Releases: wilsonzlin/hackerverse
Releases · wilsonzlin/hackerverse
dataset-39996091
Dataset up to item ID 39996091 (inclusive)
All *.arrow
files are Apache Arrow files. There are no null/NaN columns; where missing, a default value (empty string, 1970, 0, false, etc.) is used.

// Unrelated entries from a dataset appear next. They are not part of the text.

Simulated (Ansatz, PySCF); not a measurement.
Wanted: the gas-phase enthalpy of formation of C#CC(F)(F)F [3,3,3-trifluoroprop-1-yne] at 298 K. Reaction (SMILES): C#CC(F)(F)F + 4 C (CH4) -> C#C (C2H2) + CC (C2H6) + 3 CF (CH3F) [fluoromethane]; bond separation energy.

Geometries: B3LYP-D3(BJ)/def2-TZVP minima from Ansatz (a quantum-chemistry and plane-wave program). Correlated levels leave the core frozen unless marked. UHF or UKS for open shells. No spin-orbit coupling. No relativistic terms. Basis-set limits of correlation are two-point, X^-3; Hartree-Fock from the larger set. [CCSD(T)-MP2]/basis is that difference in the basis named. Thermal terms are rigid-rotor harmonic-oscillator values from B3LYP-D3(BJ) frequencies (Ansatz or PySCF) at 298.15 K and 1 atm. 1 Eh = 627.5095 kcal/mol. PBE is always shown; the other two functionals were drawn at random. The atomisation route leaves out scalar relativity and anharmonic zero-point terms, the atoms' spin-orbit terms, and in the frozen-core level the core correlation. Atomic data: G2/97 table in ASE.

File | Description | Columns |
---|---|---|
comment_sentiments.arrow | Predicted sentiment probabilities (0-1 inclusive, sum to 1) of ~30M HN comments. | id u32, positive f32, neutral f32, negative f32 |
comment_texts.arrow | Text of ~30M HN comments, HTML, unchanged from HN API. | id u32, text str |
comments.arrow | Metadata for ~30M HN comments. Authors link to an ID of a users row. |
id u32, deleted bool, dead bool, score i16, parent u32, author u32, ts timestamp, post u32 |
interactions.arrow | Posts that a user has commented on at least once. | user u32, post u32 |
post_texts.arrow | Text of ~4M posts, HTML, unchanged from HN API. | id u32, text str |
post_titles.arrow | Titles of ~4M posts, HTML, unchanged from HN API. | id u32, text str |
posts.arrow | Metadata for ~4M HN posts. emb_missing_page means the page linked to could not be crawled. URLs link to an ID of a row in the url* tables. Authors link to an ID of a users row. |
id u32, deleted bool, dead bool, score i16, author u32, ts timestamp, url u32, emb_missing_page bool |
url_metas.arrow | Extracted metadata about crawled pages. | id u32, description str, image_url str, lang str, snippet str, timestamp timestamp, timestamp_modified timestamp, title str |
url_texts.arrow | Extracted text from crawled pages. | id u32, text str |
urls.arrow | Crawler tasks. URL does not contain the protocol. | id url, url str, proto str, fetched timestamp, fetch_err str, fetched_via str, found_in_archive bool |
users.arrow | Users. IDs are arbitrary and not official. | id u32, username str |
comment-embs-data.mat | Embeddings for ~40M comments, generated using jina-v2-small. | Packed f32 LE matrix of shape (N, 512). |
comment-embs-ids.mat | Corresponding ID for each row in comment-embs-data.mat . |
Packed u32 LE matrix of shape (N,). |
post-embs-data.mat | Embeddings for ~4M comments, generated using jina-v2-small. | Packed f32 LE matrix of shape (N, 512). |
post-embs-ids.mat | Corresponding ID for each row in post-embs-data.mat . |
Packed u32 LE matrix of shape (N,). |
toppost-embs-data.mat | Embeddings for ~650K posts with score >= 10, generated using bge-m3. | Packed f32 LE matrix of shape (N, 1024). |
toppost-embs-ids.mat | Corresponding ID for each row in toppost-embs-data.mat . |
Packed u32 LE matrix of shape (N,). |